PRICING STRATEGIES

There are many ways in which the price of a product can be determined. The following are the foremost strategies that businesses are likely to use.

Contents
Competition-based pricing
Cost-plus pricing
Creaming or skimming
Limit pricing
Loss leader
Market-oriented pricing
Penetration pricing
Price discrimination
Premium pricing
Predatory pricing
Contribution margin-based pricing
Psychological pricing

Competition-based pricing


Setting the price based upon prices of the similar competitor products.
Competitive pricing is based on ''three'' types of competitive product:

★ Products have lasting distinctiveness from competitor's product. Here we can assume


★ The product has low price elasticity.


★ The product has low cross elasticity.


★ The demand of the product will rise.

★ Products have perishable distinctiveness from competitor's product, assuming the product features are medium distinctiveness.

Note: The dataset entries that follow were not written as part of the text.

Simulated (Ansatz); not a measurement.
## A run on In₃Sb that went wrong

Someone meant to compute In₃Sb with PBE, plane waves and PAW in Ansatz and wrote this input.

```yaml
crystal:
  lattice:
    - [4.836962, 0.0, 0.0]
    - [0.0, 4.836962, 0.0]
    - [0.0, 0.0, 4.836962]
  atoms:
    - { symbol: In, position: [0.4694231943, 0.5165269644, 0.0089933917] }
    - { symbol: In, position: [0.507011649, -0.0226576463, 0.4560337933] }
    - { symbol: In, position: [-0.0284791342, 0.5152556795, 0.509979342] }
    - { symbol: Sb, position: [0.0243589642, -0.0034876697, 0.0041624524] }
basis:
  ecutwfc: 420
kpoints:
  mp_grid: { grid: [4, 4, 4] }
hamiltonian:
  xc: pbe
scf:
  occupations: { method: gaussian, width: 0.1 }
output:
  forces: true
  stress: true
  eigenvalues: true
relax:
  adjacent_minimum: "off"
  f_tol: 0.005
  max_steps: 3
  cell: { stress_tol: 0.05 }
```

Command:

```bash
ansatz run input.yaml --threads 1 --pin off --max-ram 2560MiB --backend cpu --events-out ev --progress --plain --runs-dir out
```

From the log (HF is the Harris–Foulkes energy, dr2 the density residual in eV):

★ Products have little distinctiveness from competitor's product. assuming that:


★ The product has high price elasticity.


★ The product has some cross elasticity.


★ No expectation that demand of the product will rise.
The pricing is done based on these three factors.

Cost-plus pricing


Main articles: cost-plus pricing

Cost-plus pricing is the simplest pricing method. The firm calculates the cost of producing the product and adds on a percentage (profit) to that price to give the selling price.
This method although simple has two flaws; it takes no account of demand and there is no way of determining if potential customers will purchase the product at the calculated price.
Price = Cost of Production + Margin of Profit.

Creaming or skimming


Selling a product at a high price, sacrificing high sales to gain a high profit, therefore ‘skimming’ the market. Usually employed to reimburse the cost of investment of the original research into the product - commonly used in electronic markets when a new range, such as DVD players, are firstly dispatched into the market at a high price. This strategy is often used to target "early adopters" of a product/service. These early adopters are relatively less price sensitive because either their need for the product is more than others or they understand the value of the product better than others. This strategy is employed only for a limited duration to recover most of investment made to build the product. To gain further market share, a seller must use other pricing tactics such as economy or penetration.

Limit pricing


This is a strategy of pricing adopted by firms in a contestable market in order to 'limit' the ability of new entrants to take advantage of economies of scale where by costs are low enough for them to become competitive. This is one of the most popular price adjustment strategy used in the market.

Loss leader


Main articles: loss leader

A product which is sold at a loss to attract customers to buy other full priced products sold by the business.

Market-oriented pricing


Setting a price based upon analysis and research compiled from the targeted market.

Penetration pricing


Main articles: penetration pricing

The price is deliberately set at low level to gain customer's interest and establishing a foot-hold in the market.

Price discrimination


Main articles: price discrimination

Setting a different price for the same product in different segments to the market. For example, this can be for different ages or for different opening times, such as cinema tickets.

Premium pricing


Main articles: Premium pricing

Premium pricing is the practice of keeping the price of a product or service artificially high in order to encourage favorable perceptions among buyers, based solely on the price. The practice is intended to exploit the (not necessarily justifiable) tendency for buyers to assume that expensive items enjoy an exceptional reputation or represent exceptional quality and distinction.

Predatory pricing


Main articles: predatory pricing

Aggressive pricing intended to drive out competitors from a market. It is illegal in some places.

Contribution margin-based pricing


Main articles: contribution margin-based pricing

Contribution margin-based pricing maximizes the profit derived from an individual product, based on the difference between the product's price and variable costs (the product's contribution margin per unit), and on one’s assumptions regarding the relationship between the product’s price and the number of units that can be sold at that price. The product's contribution to total firm profit (i.e., to operating income) is maximized when a price is chosen that maximizes the following: (contribution margin per unit) ''X'' (number of units sold).

Psychological pricing


Main articles: psychological pricing

Pricing designed to have a positive psychological impact. For example, selling a product at £4.95 rather than £5.